Reputation: 2572
I ran a job in a SLURM cluster, and for a while, the job was running just fine. The last time I used the queue command squeue
it reported:
JOBID PARTITION NAME USER ST TIME NODES NODELIST(REASON)
2394852 serial_re CombineP user_1 R 22:29 1 bigcluster112
However, I just checked it and it now says:
JOBID PARTITION NAME USER ST TIME NODES NODELIST(REASON)
2394852 serial_re CombineP user_1 PD 0:00 1 (Priority)
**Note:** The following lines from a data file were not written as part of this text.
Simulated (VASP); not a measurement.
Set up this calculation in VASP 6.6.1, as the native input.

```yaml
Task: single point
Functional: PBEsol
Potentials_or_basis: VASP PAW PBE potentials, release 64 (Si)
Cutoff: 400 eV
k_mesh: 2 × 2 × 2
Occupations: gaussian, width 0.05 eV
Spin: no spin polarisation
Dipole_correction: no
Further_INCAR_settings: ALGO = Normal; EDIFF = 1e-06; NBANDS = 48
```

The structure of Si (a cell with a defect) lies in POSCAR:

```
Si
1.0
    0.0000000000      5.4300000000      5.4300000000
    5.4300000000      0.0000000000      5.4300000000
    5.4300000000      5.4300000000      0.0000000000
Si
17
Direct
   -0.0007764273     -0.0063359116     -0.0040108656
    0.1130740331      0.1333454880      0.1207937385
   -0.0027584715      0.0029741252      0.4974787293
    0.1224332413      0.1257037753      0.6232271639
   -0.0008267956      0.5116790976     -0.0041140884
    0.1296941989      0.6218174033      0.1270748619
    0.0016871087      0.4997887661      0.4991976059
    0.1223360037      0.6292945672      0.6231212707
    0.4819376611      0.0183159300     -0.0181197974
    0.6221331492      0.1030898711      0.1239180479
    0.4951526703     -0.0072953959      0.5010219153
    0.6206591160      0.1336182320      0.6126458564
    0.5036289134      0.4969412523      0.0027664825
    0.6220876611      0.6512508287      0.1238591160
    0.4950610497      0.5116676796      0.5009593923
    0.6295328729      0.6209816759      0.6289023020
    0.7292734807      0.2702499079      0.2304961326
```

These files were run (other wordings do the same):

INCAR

and I got an email saying the job has been "PREEMPTED". I searched online and it says that when there is a high priority job, the low priority one will stop while the high priority one runs. This is on a shared university cluster. I didn't run any other jobs. Does this mean someone else just ran a job that now put mine into a low priority one? How does one set or beat that priority? Thanks!
Upvotes: 3
Views: 5435
Reputation: 59260
Yes someone submitted a job with a higher priority, or with a QOS that has preemption rights over other QOSes, or to a partition that has preemption rights over other partitions.
Look for the word 'Preempt' in the output of scontrol show config
, scontrol show partitions
and sacctmgr list qos
for more information.
To know how the priority is computed, have a look a the output of scontrol show config | grep Priority
and look for the corresponding keywords in the slurm.conf manpage.
Upvotes: 3